Awarded a $5,000 Airborne Teacher Trust Fund grant, the Emerald Heights Elementary School art teacher was shocked and overjoyed that she would be able to continue her program through the 2007-08 school year.

Because of district budget difficulties, the art program was drastically reduced last year.

“I was surprised and really excited,” Boyer said with a laugh. “I was shocked because I asked for a lot because I wanted to ask for enough for (the grant) to be significant enough to (continue) the (art) program.”

The teacher trust fund was developed by the Airborne company to help combat declining funds in art- and music-related programs. The herbal product was created by a former second-grade teacher, Victoria Knight-McDowell, who invented it because she was constantly exposed to germs in her classroom.

Boyer said she didn’t even know what Airborne was, or that they were offering a grant to music and art teachers until she read about it in the CK Reporter.

“I hadn’t even heard of Airborne, that’s how out of the loop I was,” she added with a laugh. “They called me in August, a week before school started.”

With the $5,000 that Boyer was awarded, she will be able to have eight art sessions, each lasting 90 minutes in 20 different classrooms, whereas last year she was only able to conduct seven sessions for 80 minutes because of funding. Boyer added that she will allot $500 of the grant money to be applied toward art supplies for students.

“($500) was for supplies which was great because I didn’t have a budget for supplies last year,” she said. “(The grant) sounds like a lot, but it doesn’t go very far. “

As a winner of the Airborne Teacher Trust Fund, Boyer must also keep a blog for the next year about her classroom, lessons, activities and photos of her classroom.
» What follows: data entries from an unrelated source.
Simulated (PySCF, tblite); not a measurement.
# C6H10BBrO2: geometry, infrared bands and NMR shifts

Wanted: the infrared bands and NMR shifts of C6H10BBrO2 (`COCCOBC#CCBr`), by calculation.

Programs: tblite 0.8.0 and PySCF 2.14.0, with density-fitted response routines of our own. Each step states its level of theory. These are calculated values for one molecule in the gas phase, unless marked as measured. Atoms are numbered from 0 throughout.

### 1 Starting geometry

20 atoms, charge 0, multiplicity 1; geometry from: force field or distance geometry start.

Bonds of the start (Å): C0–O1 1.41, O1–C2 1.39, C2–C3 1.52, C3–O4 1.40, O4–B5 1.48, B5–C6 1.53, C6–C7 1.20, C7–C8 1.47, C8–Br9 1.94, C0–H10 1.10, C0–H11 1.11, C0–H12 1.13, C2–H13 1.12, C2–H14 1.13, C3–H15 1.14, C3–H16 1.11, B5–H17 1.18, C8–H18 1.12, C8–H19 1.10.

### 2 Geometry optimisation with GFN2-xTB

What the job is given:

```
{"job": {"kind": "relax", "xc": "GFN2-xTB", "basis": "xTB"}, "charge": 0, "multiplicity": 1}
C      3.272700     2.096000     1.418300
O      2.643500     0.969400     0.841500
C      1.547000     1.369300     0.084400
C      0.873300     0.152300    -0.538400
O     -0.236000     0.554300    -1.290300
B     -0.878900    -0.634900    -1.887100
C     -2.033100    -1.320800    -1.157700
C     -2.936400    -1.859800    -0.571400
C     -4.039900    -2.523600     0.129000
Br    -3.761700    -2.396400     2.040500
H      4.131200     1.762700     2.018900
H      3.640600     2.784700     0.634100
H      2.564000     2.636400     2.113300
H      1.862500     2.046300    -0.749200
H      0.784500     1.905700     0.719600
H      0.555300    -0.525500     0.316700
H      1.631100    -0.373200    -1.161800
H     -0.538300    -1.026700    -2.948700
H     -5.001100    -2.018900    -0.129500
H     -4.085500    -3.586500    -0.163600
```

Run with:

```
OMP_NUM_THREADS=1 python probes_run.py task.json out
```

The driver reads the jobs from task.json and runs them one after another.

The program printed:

Boyer has been teaching for more than 36 years. She has taught first through eighth grades, both regular and special education classes. Boyer has spent the last 15 years teaching art at Emerald Heights, an experience she said has been the most far-reaching and rewarding.

“I think the art I’ve done in the last 15 years is most important,” she said. “It reaches the most students.”

Beginning when the school opened, the art program at Emerald Heights was designed to integrate visual art into all other curriculum.

“Classroom teachers have enthusiastically embraced the program and have collaborated closely with me from the beginning,” Boyer wrote in her blog. “We feel strongly that the ability to engage all students through art has enhanced instruction in all other subjects and boosted achievement in reading, writing and math.”

In addition to the Airborne Teacher Trust Fund grant, Boyer also was awarded with the Emerald Heights Parent Teacher Association’s “Putting Children First” award worth $100. This money also will be applied to the art program.

“How great it is this teacher is using the money (from Airborne profits) to give back to the students,” Boyer said.